For the 2015 code review, the RAC was required to submit a report to the Secretary of Labor and Industry outlining the ICC codes that the RAC was adopting or modifying. 35 P.S. § 7210.108(b). The recommendations of the RAC must be adopted by the Department ''without change,'' 35 P.S. § 7210.304(a)(1), and are to be effective on October 1, 2018. 35 P.S. § 7210.108(a)(1)(i)(B).
After its review of the 2015 ICC codes was complete, the RAC submitted its report to the Secretary on May 1, 2018, outlining 37 different recommendations. On June 12, 2018, and July 23, 2018, the RAC submitted amended reports. Under section 304(a)(1) of the act the Department is required to promulgate final-omitted regulations adopting, ''without change'' the provisions of the ICC Codes outlined in the RAC's July 23, 2018, amended report. 35 P.S. § 7210.304(a)(1).
The Pennsylvania Department of Labor & Industry is responsible for enforcement of energy code requirements (and all other building code requirements) in all State-owned buildings, no matter where they are located. State-funded buildings that are not owned by the State are approved for energy compliance by all municipalities that have elected to administer and enforce the Uniform Construction Code (UCC) or, where municipalities have elected not to enforce the UCC, by the Department (commercial construction) and certified third-party agencies (residential construction) hired by the residential property owner.
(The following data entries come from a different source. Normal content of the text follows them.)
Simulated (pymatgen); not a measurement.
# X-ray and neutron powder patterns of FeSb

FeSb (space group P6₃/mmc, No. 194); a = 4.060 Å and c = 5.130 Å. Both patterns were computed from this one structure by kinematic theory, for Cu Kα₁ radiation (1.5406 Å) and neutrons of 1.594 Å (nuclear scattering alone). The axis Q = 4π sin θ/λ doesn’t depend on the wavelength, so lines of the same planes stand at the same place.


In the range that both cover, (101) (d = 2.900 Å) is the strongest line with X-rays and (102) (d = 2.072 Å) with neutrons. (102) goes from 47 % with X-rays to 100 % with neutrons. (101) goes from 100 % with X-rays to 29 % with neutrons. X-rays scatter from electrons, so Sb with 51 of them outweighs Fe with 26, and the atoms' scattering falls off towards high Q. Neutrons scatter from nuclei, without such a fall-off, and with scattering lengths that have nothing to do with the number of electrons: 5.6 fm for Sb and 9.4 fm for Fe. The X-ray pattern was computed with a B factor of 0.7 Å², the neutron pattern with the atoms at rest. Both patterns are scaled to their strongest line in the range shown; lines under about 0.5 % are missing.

The Pennsylvania Department of Labor and Industry (DLI) has the authority and responsibility to promulgate and upgrade commercial and residential energy standards, respectively, every three years, through the state's regulatory process. The code modification process does not involve public meetings, if the regulatory changes proposed only entail the adoption of the latest versions of the ICC International Codes.
Municipalities are intended to be the primary enforcement agents of energy and other building code requirements, but they are allowed to opt out of this responsibility.
As of January 1, 2011, 2,396 (94.5%) municipalities have elected to administer and enforce the UCC (are "opt-ins") and 166 (5.5%) have elected not to administer and enforce the UCC (are "opt-outs").
Opt-in municipalities may enforce the UCC in a variety of ways. They may employ their own code officials. They may retain one or more third-party agencies to enforce the UCC on their behalf. They may utilize an inter-municipal agreement that allows multiple municipalities to provide code enforcement services through a single agency. And, they may contract with a neighboring municipality to utilize its code enforcement officers.
In opt-out municipalities, the Department of Labor & Industry performs all commercial code enforcement; certified third-party agencies hired by individual property owners perform residential code enforcement.
In addition to the compliance paths in the 2015 IECC, REScheck and COMcheck are acceptable methods of compliance. For residential buildings, use of the prescriptive Alternative Residential Energy Provisions published by the Pennsylvania Housing Research Center is allowed.